Furthermore, on two prior occasions this court has been required to determine as a matter of law whether this particular parkway was a park facility or a public highway, and in each instance it has ruled it was the former. In Matter of County ofWestchester (Hutchinson River Parkway) (246 N.Y. 314) the opinion by Judge O'BRIEN points to characteristics peculiar to the parkway and refers specifically to the fact that in the charter of the defendant Park Commission the Legislature defined "park" as including *Page 235 "parkways." This definition and the consideration of other facts led the court to conclude that "The Hutchinson River Parkway does not seem to us to be `a street, avenue, highway or road' within the meaning of section 90 of the Railroad Law. * * * It is a park" (p. 318). I do not share the view of a majority of the court that the statement last quoted was not determinative of issues there decided. The point there in controversy required the court to determine whether the parkway was a street, avenue, highway or road within the meaning of section 90 of the Railroad Law. In doing so it gave consideration not only to the defendant Park Commission's charter but also to the physical characteristics of the parkway itself as finally constructed. The court appears to have had no doubt as to what was determined in the Westchester County case (supra) when later, inWestchester Electric R.R. Co. v. Westchester County ParkCommission (255 N.Y. 297), it reiterated its ruling upon that point in the introductory statement of the opinion: "The Hutchinson River Parkway, which is a park [citing Matter ofCounty of Westchester, supra], was laid out by defendant Commission * * *" (p. 299).
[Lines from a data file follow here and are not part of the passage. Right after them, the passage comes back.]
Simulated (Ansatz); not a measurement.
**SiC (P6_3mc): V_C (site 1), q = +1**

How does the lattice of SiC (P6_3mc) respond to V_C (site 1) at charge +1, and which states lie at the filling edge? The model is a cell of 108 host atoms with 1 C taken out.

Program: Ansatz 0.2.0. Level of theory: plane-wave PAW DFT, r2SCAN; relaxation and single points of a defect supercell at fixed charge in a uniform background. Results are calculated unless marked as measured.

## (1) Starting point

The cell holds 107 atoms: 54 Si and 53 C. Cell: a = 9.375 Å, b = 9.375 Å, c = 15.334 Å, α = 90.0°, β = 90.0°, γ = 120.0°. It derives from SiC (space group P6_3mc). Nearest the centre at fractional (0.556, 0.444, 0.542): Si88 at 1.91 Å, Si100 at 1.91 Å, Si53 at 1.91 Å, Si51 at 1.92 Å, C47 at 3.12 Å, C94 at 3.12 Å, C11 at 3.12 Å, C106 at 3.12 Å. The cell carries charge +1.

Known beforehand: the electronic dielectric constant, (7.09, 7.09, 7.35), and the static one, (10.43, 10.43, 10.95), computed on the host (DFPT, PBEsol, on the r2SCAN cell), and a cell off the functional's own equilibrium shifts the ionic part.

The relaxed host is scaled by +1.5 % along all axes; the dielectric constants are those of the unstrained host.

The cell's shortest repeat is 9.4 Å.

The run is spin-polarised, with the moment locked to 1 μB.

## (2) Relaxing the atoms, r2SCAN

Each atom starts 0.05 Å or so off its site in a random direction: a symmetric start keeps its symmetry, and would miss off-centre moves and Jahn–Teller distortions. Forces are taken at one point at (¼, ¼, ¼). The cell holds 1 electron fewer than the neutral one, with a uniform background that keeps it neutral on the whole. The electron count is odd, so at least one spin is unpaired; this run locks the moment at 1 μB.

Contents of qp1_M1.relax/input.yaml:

If, therefore, as I believe, the parkway is a park facility — not a public highway within the prohibition of section 54 of the Vehicle and Traffic Law — there remains for consideration the question whether the Board of Supervisors of Westchester county had the power to enact Local Law No. 5, which makes provision for the collection of motor vehicle tolls for the use of the parkway.

The authority of Westchester county, acting through its agent, the defendant Park Commission, to acquire lands for park purposes and to build parkways, has not been questioned. Nor can there be doubt that, in offering to public use the wide variety of park facilities which that county now affords and in the maintenance and control of those facilities, the county acts in a proprietary capacity — not governmental. What was said by Judge POUND inAugustine v. Town of Brant (249 N.Y. 198) in reference *Page 236 to the maintenance and control of a park by a township applies with equal force to the defendant county's function in its control of the parkway (p. 204): "The establishment of town parks is not a public duty imposed upon the town and the town does not act as an agent of the State when it avails itself of the privilege of maintaining them. * * * When the town assumes the authority to own and maintain parks, it goes outside the political power of a local subdivision of the State to engage in a quasi private undertaking" (p. 205). (Cf. Collentine v.City of New York, 279 N.Y. 119, 124.)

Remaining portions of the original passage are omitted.